Id. This approach adopted in Leggett remains the majority rule used by courts in other jurisdictions. See Ware v. Crowell, 251 Va. 116, 465 S.E.2d 809 (1996); Martin v. Smith, 404 So.2d 341 (Ala. 1981); Stewart v. McDade, 256 N.C. 630, 124 S.E.2d 822 (1962); and Anderson v. Forbes, 169 Tenn. 223, 84 S.W.2d 104 (1935); Henrich v. Newell, 59 S.D. 372, 240 N.W. 327 (1932). See also CJS: 26B C.J.S. Descent and Distribution § 69 (2004). In general, these courts hold that releases by expectant heirs are enforceable if the agreement to release the expectancy is supported by valuable consideration and is free from fraud. Id. In sum, when a court considers whether an agreement to release an expectancy interest is enforceable, it evaluates the agreement for the same elements as it would in determining the enforceability of any contract: offer, acceptance and consideration. Id. Thus, as with any other agreement, an agreement to release an expectancy interest is not enforceable when it lacks proof that an offer to release the expectancy interest was made, that the offer was accepted, and that consideration of an advancement or other valuable consideration was given in exchange for the release.

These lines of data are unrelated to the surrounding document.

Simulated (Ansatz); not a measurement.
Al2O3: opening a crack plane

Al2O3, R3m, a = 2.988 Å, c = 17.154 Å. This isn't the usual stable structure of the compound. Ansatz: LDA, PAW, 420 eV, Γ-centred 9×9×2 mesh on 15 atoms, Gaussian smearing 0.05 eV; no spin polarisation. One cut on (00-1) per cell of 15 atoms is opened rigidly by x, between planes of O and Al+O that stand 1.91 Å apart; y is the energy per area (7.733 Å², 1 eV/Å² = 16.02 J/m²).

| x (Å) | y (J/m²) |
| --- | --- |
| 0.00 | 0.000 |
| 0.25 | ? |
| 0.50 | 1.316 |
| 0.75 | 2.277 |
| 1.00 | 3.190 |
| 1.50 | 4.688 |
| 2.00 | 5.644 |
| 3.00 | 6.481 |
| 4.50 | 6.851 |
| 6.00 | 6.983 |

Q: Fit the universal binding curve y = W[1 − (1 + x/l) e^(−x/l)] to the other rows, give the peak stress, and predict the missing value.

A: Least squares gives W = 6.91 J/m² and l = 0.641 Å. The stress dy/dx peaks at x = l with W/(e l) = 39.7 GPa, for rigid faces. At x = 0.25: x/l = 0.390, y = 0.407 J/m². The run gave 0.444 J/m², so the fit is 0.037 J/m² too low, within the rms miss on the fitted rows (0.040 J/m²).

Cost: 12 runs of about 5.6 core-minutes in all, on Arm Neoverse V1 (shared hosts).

In the instant case, the record clearly reflects that Mary Ann made a formal offer in the July 3 memorandum to release her expectancy interest in both her grandmother’s estate and her mother’s estate. The record, however, does not reflect that Mrs. Brown accepted Mary Ann’s offer to release her expectancy interest, either through her conduct, her actions, her words, or her signature on the memorandum. In fact, as the circuit court indicated in its order, Mrs. Brown’s conduct after the offer suggests otherwise. Subsequent to the offer, she executed a will that left Mary Ann a portion of the trust assets, including the Browns’ home and its contents. Based on this conduct, the court concluded that “it is clear that Mrs. Brown declined to concede to Ms. Gregory’s unilateral request.” According to the majority rule adopted by this court over sixty years ago in Leggett v. Martin, supra, a release of an expectancy interest will not be enforced unless, without fraud, there is an offer, an acceptance, and consideration of an advancement or other valuable consideration given in exchange for the release. See Ware v. Crowell, supra; Martin v. Smith, supra; Stewart v. McDade. supra; Anderson v. Forbes, supra; and Henrich v. Newell, supra. Because substantial evidence supports the circuit court’s finding that Mary Ann’s one-sided offer was not accepted by Mrs. Brown, we affirm on this point. Consequently, we need not decide whether the July 3 memorandum was supported by adequate consideration.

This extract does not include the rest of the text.